‘The Hobbit…’: Much more than expected
You would think that, after the “The Lord of the Rings” film franchise, filmmakers would give the Hobbits and their fantasticating adventures a good, long rest. But, viewers’ interest in the frisky, pint-sized charmers remains high, so why not (profitably) give them more and more of what they want?
Just in time for Christmas, the new movie “The Hobbit: An Unexpected Journey” was shown in local theaters, and the screening we caught recently proved that there’s more movie moxie left in the “extended” film franchise.
Focus on Bilbo
This time around, the focus is on a hobbit, Bilbo Baggins, whose placid life is shaken up a lot when Gandalf the Grey, the winking wizard, decides to take him way away from his comfort zone, on an exciting but dangerous adventure to retrieve part of the immense and priceless treasure hoarded in a lost kingdom by the ferocious dragon, Smaug, that conquered it two generations ago.
Gandalf’s small “attack force” is made up mostly of dwarves, but it also includes Thorin, the conquered kingdom’s grandson and heir.
He looks down on Gandalf’s hobbit friend, so the “Interloper” has to prove himself by saving his life much later in the story.
For his part, the hobbit resents Gandalf’s decision to shake up his life by exposing him to great risks. Later, however, he realizes that the wizard has done him a big favor, because he’s been forced to discover the unseen and unrealized hero within himself.
This is one of the movie’s central themes that its producers hope will impinge on viewers’ self-image as well. No, they need not engage dragons and other gigantic monsters in deadly battle, but they should be open to the many possibilities that life has to offer!
The film’s best suit is its seemingly unending series of creative and imaginative visualizations, including some truly lovely vistas that linger in the mind’s eye long after the viewer leaves the theater.

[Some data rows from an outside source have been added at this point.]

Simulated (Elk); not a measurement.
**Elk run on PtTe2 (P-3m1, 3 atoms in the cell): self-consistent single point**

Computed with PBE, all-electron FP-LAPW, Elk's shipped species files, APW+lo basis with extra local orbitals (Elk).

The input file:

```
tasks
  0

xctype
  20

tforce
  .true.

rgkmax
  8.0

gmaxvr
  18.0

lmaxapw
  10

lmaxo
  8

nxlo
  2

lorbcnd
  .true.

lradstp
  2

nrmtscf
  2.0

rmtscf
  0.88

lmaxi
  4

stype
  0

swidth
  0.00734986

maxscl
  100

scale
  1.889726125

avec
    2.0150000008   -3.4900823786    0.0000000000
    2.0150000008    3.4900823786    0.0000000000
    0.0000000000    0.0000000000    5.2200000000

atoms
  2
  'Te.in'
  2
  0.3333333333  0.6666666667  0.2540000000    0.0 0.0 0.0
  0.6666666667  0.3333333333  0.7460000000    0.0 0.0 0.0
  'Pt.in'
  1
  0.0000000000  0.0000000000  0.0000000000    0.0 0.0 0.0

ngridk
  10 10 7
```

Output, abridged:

Also quite attractive and exciting are the different colorful characters, both villainous and heroic, that the production conjures up.
Best of all, “Hobbit” is funnier than the “Lord of the Rings” films. Taking its cue from the fact that many of its key characters are dwarves, it skews its storytelling closer to the “Snow
White and the Seven Dwarves” matrix, where each of the heroine’s tiny protectors is imbued with a droll quirk or two.
A little longer
The movie is perhaps 20 minutes longer than it should be, but its storytelling is so brisk and diverting that we don’t feel the onus of its excessive length all that much. Well, we do notice that its key encounter with Gollum is too extended to be crisply droll, but the fascinating creature has become a star and icon in his own right, so more than the usual attention should be paid.
On point of digitized visuals, “Hobbit” hits a prodigiously high level of achievement with its truly fantastic finale, which features what appear to be hundreds of writhing blobs, in a hideously mordant mural straight out of Heironymus Bosch. Given its potentially redundant “prequel” conceit, “An Unexpected Journey’s” virtues and graces are truly more than expected!